AMD's Fastest Mobile Dual-Core

Okay, so that's not technically accurate: as of this writing there's a 45-watt Phenom II X620 BE running at 3.1GHz, but I challenge our readership to find a notebook employing that chip. That leaves us with the L645D enjoying the mobile equivalent of an Athlon II X2 250, a $60 desktop chip that still offers enough horsepower to do general computing fairly comfortably. Remember that AMD is the reigning budget champion on the desktop. So that said, can a 3GHz AMD chip close the gap with Intel's hardware?

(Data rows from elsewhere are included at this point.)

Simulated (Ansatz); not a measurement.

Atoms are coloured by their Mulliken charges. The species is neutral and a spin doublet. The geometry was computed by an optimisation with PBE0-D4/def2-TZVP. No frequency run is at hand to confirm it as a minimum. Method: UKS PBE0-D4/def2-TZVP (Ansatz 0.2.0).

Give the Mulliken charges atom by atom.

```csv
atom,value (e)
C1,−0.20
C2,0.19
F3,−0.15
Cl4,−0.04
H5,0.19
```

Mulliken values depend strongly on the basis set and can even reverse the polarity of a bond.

The two main take-aways here are that at 3GHz, AMD can at least hang with the i3-370M for the most part, and that AMD's mobile tri-core and quad-core chips were probably ill-advised. The extra headroom afforded by only having two cores allows the N660's 3GHz core clock to meet or beat the P920 with its four 1.6GHz cores and the N830 with its three 2.1GHz cores in even heavily threaded workloads. Ultimately the N660 is going to seem a little slow by comparison, but it's still offering a healthy amount of performance for most tasks and I wouldn't be completely aggravated doing more processor-intensive work (like video editing) on it.

Unfortunately, though the extra 800MHz on the processor gives the L645D a leg up on Sony's EE34, the HD 4200/4250 starts to show its age again. Intel's HD graphics in the Dell Latitude post numbers on par with it in most disciplines (beating it soundly in 3DMark Vantage), but when we get to actual game testing we'll find that to be less the case.

This is where it would be good to point out that Toshiba loses one of the main points of leverage AMD's integrated graphics have over Intel's solutions: driver quality. As Jarred has mentioned in the past (and it does bear repeating), Toshiba has inexplicably opted out of AMD's mobile driver program, leaving you at their mercy. Sony doesn't get off any lighter: they opted out, too. There's really no good reason for this (especially since downloading the actual driver on another machine and then installing it on these notebooks still works), and it actively sabotages one of the strongest aspects of AMD's graphics hardware.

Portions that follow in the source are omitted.